# Complex Integration

1. Oct 16, 2007

### strangequark

1. The problem statement, all variables and given/known data

Compute the following integrals using the principle value of $$z^{i}$$

a.
$$\int z^{i} dz$$ where $$\gamma_{1}(t)=e^{it}$$ and $$\frac{-\pi}{2}\leq t \leq \frac{\pi}{2}$$

b.
$$\int z^{i} dz$$ where $$\gamma_{1}(t)=e^{it}$$ and $$\frac{\pi}{2}\leq t \leq \frac{3\pi}{2}$$

2. Relevant equations

3. The attempt at a solution

There is a "hint" with the problem that says one of the integrals is easier than the other.
I don't see why, for part a, I can't use a branch cut along the negative real axis, so that $$z^{i}$$ will be analytic along the path.
And for part b, i don't see why I can't simply use a different branch cut, say one along the positive real axis, so that $$z^{i}$$ will then be analytic along that path.

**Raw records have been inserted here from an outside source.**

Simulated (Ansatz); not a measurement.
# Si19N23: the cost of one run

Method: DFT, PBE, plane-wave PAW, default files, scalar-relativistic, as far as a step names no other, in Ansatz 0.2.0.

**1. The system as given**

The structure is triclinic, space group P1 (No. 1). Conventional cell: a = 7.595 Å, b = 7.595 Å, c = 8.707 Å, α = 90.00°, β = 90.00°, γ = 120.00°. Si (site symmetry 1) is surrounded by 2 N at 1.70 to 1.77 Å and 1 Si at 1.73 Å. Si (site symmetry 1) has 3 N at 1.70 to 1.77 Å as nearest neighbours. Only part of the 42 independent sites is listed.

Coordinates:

Then for each, I can just take the antiderivative:

$$F(z)=\frac{z^{i+1}}{i+1}$$

and plug in the end points...

If I do, I get:

a. $$\int z^{i} dz = \frac{i^{i+1}}{i+1}+\frac{(-i)^{i+1}}{i+1} = (\frac{e^{\frac{\pi}{2}}}{2}+\frac{e^{\frac{\pi}{2}}}{2}i)-(-\frac{e^{\frac{\pi}{2}}}{2}-\frac{e^{\frac{\pi}{2}}}{2}i ) = cosh(\frac{\pi}{2})+cosh(\frac{\pi}{2})i$$

and I will get the same thing for b.

Is there something I am missing? Do I ned to parameterize the integral or is what I am doing correct?

I'm thinking that because $$f(z)=z^{i}$$ is entire, and that the region in which the curve lies will be simply connected.... then the anitderiv exists and since $$i$$ is just a constant, then the primitive of $$f(z)$$ will be $$F(z)=\frac{z^{i+1}}{i+1}$$...